Local day care owner is Washington’s small business person of the year

MILL CREEK — Lori Blades started her business because she was a single mother, not in spite of it.

She worked as a bartender and waitress in the 1980s and struggled with putting her daughter, Amber Burnett, into the care of others.

“I was really uncomfortable with the child care I was able to find for her,” Blades said. “It broke my heart to leave her in the care of someone else. I thought I could do a better job. I could be good at this.”

That led her to launch what would eventually become Kids ‘N Us Early Learning Academies, day care for children 12 years old and younger.

The company has grown over the years and now employs 140 people who care for more than 800 children at five locations, four in Snohomish County and one in Skagit County.

Her success has led her to be named the Small Business Person of the Year for Washington by the Small Business Administration. She is to attend a gala at the Museum of Flight in Seattle on April 30 and then head to Washington, D.C., in early May for more honors.

“I’m going to go to the State Department, I’m going to the White House,” Blades said. “I’m just so ecstatic, I’m tickled pink. I can’t believe this is happening to me.”

Businesses are judged on a number of criteria for the award and Blades was a convincing winner, said Matthew Williams of the Seattle office of the SBA.

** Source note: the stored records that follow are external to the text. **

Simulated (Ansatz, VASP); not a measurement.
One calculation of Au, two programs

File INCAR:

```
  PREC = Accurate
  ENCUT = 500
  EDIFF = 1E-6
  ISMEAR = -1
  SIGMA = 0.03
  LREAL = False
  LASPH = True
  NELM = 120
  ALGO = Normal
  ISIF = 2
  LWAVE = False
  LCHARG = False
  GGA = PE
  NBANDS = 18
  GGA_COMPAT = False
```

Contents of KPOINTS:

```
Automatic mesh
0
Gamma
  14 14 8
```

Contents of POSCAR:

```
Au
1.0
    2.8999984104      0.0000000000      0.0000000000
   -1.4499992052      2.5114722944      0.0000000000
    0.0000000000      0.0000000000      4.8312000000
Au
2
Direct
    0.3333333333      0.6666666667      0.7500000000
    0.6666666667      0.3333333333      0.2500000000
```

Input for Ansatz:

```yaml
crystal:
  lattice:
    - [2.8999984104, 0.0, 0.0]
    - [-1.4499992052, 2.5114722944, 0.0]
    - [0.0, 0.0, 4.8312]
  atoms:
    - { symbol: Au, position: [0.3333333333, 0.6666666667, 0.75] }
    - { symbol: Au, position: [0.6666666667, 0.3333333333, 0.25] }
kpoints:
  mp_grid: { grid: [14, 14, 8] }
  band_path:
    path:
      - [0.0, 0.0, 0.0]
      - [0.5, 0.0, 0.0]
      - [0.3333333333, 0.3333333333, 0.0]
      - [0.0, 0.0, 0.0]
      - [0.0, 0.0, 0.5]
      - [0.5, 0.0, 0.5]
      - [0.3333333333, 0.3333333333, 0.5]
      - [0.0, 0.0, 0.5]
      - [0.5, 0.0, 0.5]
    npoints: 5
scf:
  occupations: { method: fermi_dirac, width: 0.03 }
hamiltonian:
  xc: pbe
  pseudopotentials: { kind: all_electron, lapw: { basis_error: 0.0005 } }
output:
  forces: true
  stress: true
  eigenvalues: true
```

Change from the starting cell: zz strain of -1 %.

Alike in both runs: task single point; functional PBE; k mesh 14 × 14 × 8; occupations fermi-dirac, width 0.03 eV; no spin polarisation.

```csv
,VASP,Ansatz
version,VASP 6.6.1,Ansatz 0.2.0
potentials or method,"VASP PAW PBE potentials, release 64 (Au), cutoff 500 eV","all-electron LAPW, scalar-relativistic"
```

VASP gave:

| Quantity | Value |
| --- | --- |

“She was top marks across the board on all of the categories — her staying power, her growth in number of employees and her ability to overcome adversity,” Williams said.

Blades also displays an impressive amount of business savvy, said Kim Willis, president and CEO of Ameritrust, a Seattle based firm that works with the SBA to finance small business owners. Willis nominated Blades for the award.

“We deal with a lot of business owners and we don’t see that type of business owner come around that often,” Willis said. “It’s been very fun to watch her grow and reap the rewards of her hard work.”

It’s the second year in a row that a Snohomish County business won the award. Last year, aerospace manufacturer and machine shop Cobalt Enterprises of Granite Falls and its owners, Fred Schule and Paul Clark, was recognized by the SBA with the award.

Blades, 54, had dropped out of high school as a ninth-grader after splitting time between her divorced parents’ homes in Snohomish County and Nevada. She eventually obtained her GED in 1979, the year she should have graduated from high school.

She had Amber with a husband who she divorced after a year of marriage. That’s when she was working as a waitress and bartender. She started doing home day care in 1984 and eventually went into business with a relative in 1986.

It was in 1988 that she struck out on her own and started her first Kids ‘N Us Early Learning Academy in a leased building in south Everett.

Juggling a new business and being a single mom was difficult, Blades said.

“I grabbed her out of bed at 4 in the morning, got in and opened up the school at 5 a.m. and then you work until 7 p.m. until the school closes and then you figure out a way to feed her dinner there, because you have to stay and do the books,” Blades said. “Then you come in on the weekends to wax the floors and paint the walls, in those days I actually striped the parking lot myself with a roller.”

She added a second location in Marysville in 1992 and then a third in 2002 in Lake Stevens. It was at that location that Blades overcame another obstacle.

Her father took ill about the time the Lake Stevens center opened. She spent a great deal of time with him and less time focusing on the business. Her bookkeeper told her the new location was struggling.

“She kept telling me, ‘We’re not doing so well, we’re not doing so well,’” Blades said. “I was so busy caring for my father that I just trusted her. I didn’t have enough safeguards in place.”

When the bookkeeper went on vacation, Blades met her accountant at the location on a routine visit. He asked for a financial statement on the business.

“I said there was a big stack of mail over here, but my bookkeeper told me not to open it,” Blades said. “He goes, ‘What do you mean not to open it?’ I was naive Lori.”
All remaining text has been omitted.